Research shows that acts of kindness not only benefit the person who receives the kindness but also release endorphins responsible for feelings of contentment in the person offering the kindness.
A simple daily act of kindness for yourself, for someone else, or for Nature will do wonders for your mood. Can you commit to thirty days of kindness? For yourself, set aside time in silence to affirm your life's path, to recognize your courage in trying something new, or to acknowledge being just the way you are. Forgive a mistake. Take time to walk outside and notice beauty, or just rest in a peaceful spot. For others, find small, simple ways to offer love, support, and encouragement with notes, calls, sharing food, doing a chore, or bringing flowers. For Nature, invite in wildlife with garden plants and birdseed, or give to causes and charities that work to restore habitat and diversity.

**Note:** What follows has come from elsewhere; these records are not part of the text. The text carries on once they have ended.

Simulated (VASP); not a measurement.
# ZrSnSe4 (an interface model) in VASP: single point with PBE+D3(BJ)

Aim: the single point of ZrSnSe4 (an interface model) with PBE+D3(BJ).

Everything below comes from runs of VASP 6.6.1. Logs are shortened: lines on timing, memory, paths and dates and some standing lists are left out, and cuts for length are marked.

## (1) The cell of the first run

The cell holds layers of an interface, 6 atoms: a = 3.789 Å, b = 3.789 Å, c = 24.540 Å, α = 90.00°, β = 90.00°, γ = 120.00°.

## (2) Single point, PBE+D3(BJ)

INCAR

Listening with an open heart and without agenda is one of the greatest gifts we can offer someone.
Invite a friend or family member to go for a walk or for tea. Ask how that person is doing— and be present for the answer. With sincere open questions, encourage them to share more deeply. Or make a phone call to a good friend: Sometimes it's when speaking on the phone that we get the chance to really listen. When someone is lonely, sad, or trying to make a big decision, it is a gift to track and remember what is being shared so you can be a clear mirror for them.
I think about forgiveness when I'm watering the garden and suddenly little or no water comes out because there's a kink in the hose.
Is there a situation or person in your life you have not forgiven? Are you carrying resentment about something within yourself? Take this opportunity to be completely honest. Write down on a piece of paper: "I don't forgive because____." Reflect on how long you have been living with anger, resentment, or negative judgment, and think about how it makes you feel. Write three benefits for holding on to the resentment exactly as you're carrying it. Maybe it's outrage or disappointment, or maybe it seems easier than dealing with the situation directly.